My algorithm that extracts the largest box that can be made from smaller boxes, is too slow

Question

Imagine a cube based world (such as Minecraft, Trove, or Cube World) where everything is made up of identically sized cubes and all the cubes are of the same kind.

The goal is to represent the world with the fewest number of rectangular boxes (by merging cubes but retaining convex shape (aka, a rectangular box shape)). My algorithm succeeds at this, but its performance is too slow for its intended purpose. Are there faster algorithms?

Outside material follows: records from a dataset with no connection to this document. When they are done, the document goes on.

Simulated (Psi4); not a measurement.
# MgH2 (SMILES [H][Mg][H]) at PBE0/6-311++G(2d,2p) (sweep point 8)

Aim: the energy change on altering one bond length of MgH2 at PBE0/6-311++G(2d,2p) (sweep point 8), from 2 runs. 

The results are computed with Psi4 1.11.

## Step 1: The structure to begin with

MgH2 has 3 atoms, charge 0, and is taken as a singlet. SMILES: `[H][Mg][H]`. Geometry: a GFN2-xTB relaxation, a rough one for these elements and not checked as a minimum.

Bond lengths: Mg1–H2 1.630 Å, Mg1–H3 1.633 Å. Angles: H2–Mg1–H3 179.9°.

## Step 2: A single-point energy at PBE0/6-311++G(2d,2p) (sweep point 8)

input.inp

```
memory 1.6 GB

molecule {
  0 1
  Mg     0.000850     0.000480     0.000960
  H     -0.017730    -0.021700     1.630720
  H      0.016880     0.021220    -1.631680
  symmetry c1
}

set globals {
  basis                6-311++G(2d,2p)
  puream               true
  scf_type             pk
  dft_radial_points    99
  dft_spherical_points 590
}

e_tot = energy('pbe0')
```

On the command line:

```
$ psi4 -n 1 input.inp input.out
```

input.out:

The pseudo-C#-code for my algorithm is basically:

struct Coordinate { int x,y,z; }; //<-- integer based grid
HashSet<Coordinate> world; // <-- contains all the cubes

//width, height, and length represent how many cubes it spans
struct RectangularBox { Coordinate coord; int width,height,length; }

void Begin()
{
    List<RectangularBox> fewestBoxes = new List<RectangularBox>();
    while(world.Count > 0)
    {
         RectangularBox currentLargest = ExtractLargest();
         fewestBoxes.Add(currentLargest);
         world.RemoveRange(currentLargest.ContainedCubes());
    }
    //done; `fewestBoxes` contains the fewest rectangular boxes needed.
}

private RectangularBox ExtractLargest()
{
    RectangularBox largestBox = new RectangularBox();
    foreach (Coordinate origin in world)
    {
        RectangularBox box = FindMaximumSpan(origin);
        if (box.CalculateVolume() >= largestBox.CalculateVolume())
            largestBox = box;
    }
    return largestBox;
}

private RectangularBox FindMaximumSpan(Coordinate origin)
{
    int maxX, maxY,maxZ;
    while (world.Contains(origin.Offset(maxX, 0, 0))) maxX++;
    while (world.Contains(origin.Offset(0, maxY, 0))) maxY++;
    while (world.Contains(origin.Offset(0, 0, maxZ))) maxZ++;

    RectangularBox largestBox;
    for (int extentX = 0; extentX <= maxX; extentX++)
        for (int extentY = 0; extentY <= maxY; extentY++)
            for (int extentZ = 0; extentZ <= maxZ; extentZ++)
            {
                int lengthX = extentX + 1;
                int lengthY = extentY + 1;
                int lengthZ = extentZ + 1;
                if (BoxIsFilledWithCubes(origin, lengthX, lengthY, lengthZ))
                {
                    int totalVolume = lengthX * lengthY * lengthZ;
                    if (totalVolume >= largestBox.ComputeVolume())
                        largestBox = new RectangularBox(origin, lengthX, lengthY, lengthZ);
                }
                else
                    break;
            }
    return largestBox;
}

private bool BoxIsFilledWithCubes(Coordinate coord, 
    int lengthX, int lengthY, int lengthZ)
{
    for (int gX = 0; gX < lengthX; gX++)
        for (int gY = 0; gY < lengthY; gY++)
            for (int gZ = 0; gZ < lengthZ; gZ++)
                if (!world.Contains(coord.Offset(gX, gY, gZ)))
                    return false;
    return true;
}

Essentially, for every block in the world, it first finds how many contigious blocks there are in each of the three positive dimensions (+X, +Y, +Z). And then it kinda flood-fills that volume and checks which is the largest filling that isn't missing any blocks.

---

Update: Since I seemed to have implied this was for a game's rendering engine, I just want to clarify, this isn't for a game's rendering engine; it's for a file-converter; no GUI.

Answer 1

You can make use of the fact that when

 BoxIsFilledWithCubes(c,x,y,z)

returns true, then it is not necessary to check in BoxIsFilledWithCubes(c,x+1,y,z) all those cubes in the coordinate range "(c,x,y,z)" again. You need only to check those cubes with the new x-coordinate c.x + (x+1). (Same is true for y+1, or z+1). More generally, by splitting up a box into two smaller boxes (for which you might already know if they are both filled with cubes, or not both filled), you can apply a divide-and-conquer technique here, which becomes faster than your original approach when you cache the intermediate results.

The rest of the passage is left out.